Editing and Adjustment a.k.a Post-Processing (as part of a Digital Workflow)

This is the meat of the work that goes into each image. Its interesting that more photographers want to know about your post-processing that any other phase in your workflow. Lets face it, file management is not as interesting. Post-processing is one of the most fun and difficult parts of your workflow. It can turn your image into a piece of art, or pixel junk. But it takes a lot of experience to know what you are doing.

post-processing

There are tons of tools that can be used, but none as widely used or known as Adobe Photoshop. In fact, the word photoshop is been made a verb and its synonymous with the editing and processing of a image. There are even times when photographers already know how they are going to Photoshop an image at the moment they are shooting it... (essentially fixing it) There are tons of books, articles and web sites teaching, instructing, guiding and showing how to add, change and construct your workflow. The thing is that each discipline requires a different workflow, and each file is edited in a different way. In the case of photojournalist, there are a code of ethics that even prevents them from the manipulation of the material they are to submit - (keeping certain image tuning practices still at the table).

But what is involved? Well, a good resource to start is this Tutorials For Photoshop CS3.COM.. but an example could be something like the article written by Roman Zolin.

But if I were to take my workflow as an example - what would it look like? In general terms - like this:


Picture 5

  • I do the retouching first - that is a layer where by using the liquify, clone, heal and other tools I re-shape, re-skin and clean surfaces and distractions that the image might present. In the above image, the amount of changes were rather small and almost no adjustments were done with the exception of some light re-touching of the skin.
  • My second step is the mask creation for the isolation of layers - in this case there are only two (the model with the tree and the background). This is so I can process them separately.
  • Tonality and colour changes are the last step that I tackle - These include level, curves, shift, contrast, saturation adjustments etc. This image does not show it, but skin colour correction also occurs (and typically before and isolated to the rest of the image components, by reducing some red shifts that happens by the DRLSs). These can some times be done at a specific area.

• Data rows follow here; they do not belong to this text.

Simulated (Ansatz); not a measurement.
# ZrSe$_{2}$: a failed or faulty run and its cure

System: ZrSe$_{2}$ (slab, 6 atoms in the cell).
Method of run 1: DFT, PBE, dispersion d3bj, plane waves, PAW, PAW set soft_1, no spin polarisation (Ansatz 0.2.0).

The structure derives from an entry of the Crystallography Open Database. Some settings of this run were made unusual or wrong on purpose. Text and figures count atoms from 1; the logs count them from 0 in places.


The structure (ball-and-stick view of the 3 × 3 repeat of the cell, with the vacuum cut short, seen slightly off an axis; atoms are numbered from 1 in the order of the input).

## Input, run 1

Other photographers do things differently. When smarts and budget allows, a photographer reaches out to a professional re-toucher. It has to be said that plenty of patience, time, knowledge and skills go into a post-processing phase and when you are looking for quality, a professional retoucher would be a smart way to address it. The following sample is from a skilled retoucher by the name of Bianca Carosio. This is a great before/after sample of what can be done when you have the skills.


Vogue_Doll
(Before/After post-processing sample - Photographer: Quavondo | Retoucher Bianca Carosio)


My sample image was a simple image to post-process as I had achieved what I wanted when I shot the image. At the end of the process, and this is key for the rest of the workflow, each version has to go back into the library. I make use of a feature in Aperture to "stack" images, this way I keep track of the original RAW, the developed version and the final PSD, which is then used used to generate all the final versions.